Friday 24 May 2013
A drone monitoring system that could track potentially deadly floods in real time to sound an alarm before they hit is being developed in the Kingdom. Existing forecasting models are good at predicting roughly when an area might experience the right mix of conditions to create a flash flood, but they can't say precisely when or where a flood will strike. Flash floods are quick and deadly. At least 13 people died when a surge hit parts of the Kingdom earlier this month. In 2010, thunderstorms dumped rain over arid land to the east of Jeddah, hitting the city with no warning, resulting in 124 deaths.
Christian Claudel at KAUST (King Abdullah University of Science and Technology) is working on the drone system that could give such cities between 30 minutes and 2 hours of warning, as well as predicting the flood's path. In the proposed system a group of about 10 drones would drop disposable wireless sensors across the region at risk; any sensors meeting floodwater would be carried away on the current while the drones tracked their signal. Data showing the sensors' changing positions would be relayed by the drones to a central database to create a model of floodwater flow, Claudel said.
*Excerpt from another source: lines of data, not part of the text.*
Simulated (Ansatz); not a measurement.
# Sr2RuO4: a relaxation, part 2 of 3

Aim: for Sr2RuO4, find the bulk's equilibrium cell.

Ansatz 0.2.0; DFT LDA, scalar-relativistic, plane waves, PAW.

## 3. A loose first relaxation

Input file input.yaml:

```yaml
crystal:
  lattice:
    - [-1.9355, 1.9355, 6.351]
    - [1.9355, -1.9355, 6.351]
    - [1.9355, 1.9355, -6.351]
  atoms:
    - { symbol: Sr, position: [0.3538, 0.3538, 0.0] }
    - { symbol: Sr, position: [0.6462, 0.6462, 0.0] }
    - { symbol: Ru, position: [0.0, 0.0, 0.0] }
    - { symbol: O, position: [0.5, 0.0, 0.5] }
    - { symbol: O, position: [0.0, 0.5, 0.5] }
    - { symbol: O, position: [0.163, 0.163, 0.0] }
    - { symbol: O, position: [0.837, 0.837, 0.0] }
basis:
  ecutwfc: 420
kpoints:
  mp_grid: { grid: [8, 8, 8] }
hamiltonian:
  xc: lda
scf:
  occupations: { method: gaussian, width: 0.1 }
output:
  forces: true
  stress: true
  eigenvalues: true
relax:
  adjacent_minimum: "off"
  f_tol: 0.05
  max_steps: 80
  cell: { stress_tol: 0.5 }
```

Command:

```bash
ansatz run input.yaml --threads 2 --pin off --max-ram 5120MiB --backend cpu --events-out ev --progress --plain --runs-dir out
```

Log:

"The sensors are made of printed circuits on paper, which reduces the cost of the device," an advantage over dedicated, expensive sensors with their own communications systems that may never be recovered, he said. Kristen Rasmussen, who studies flash flooding at the University of Washington in Seattle, says it would be really useful to combine the drone system with existing models that take account of terrain and how the water moves.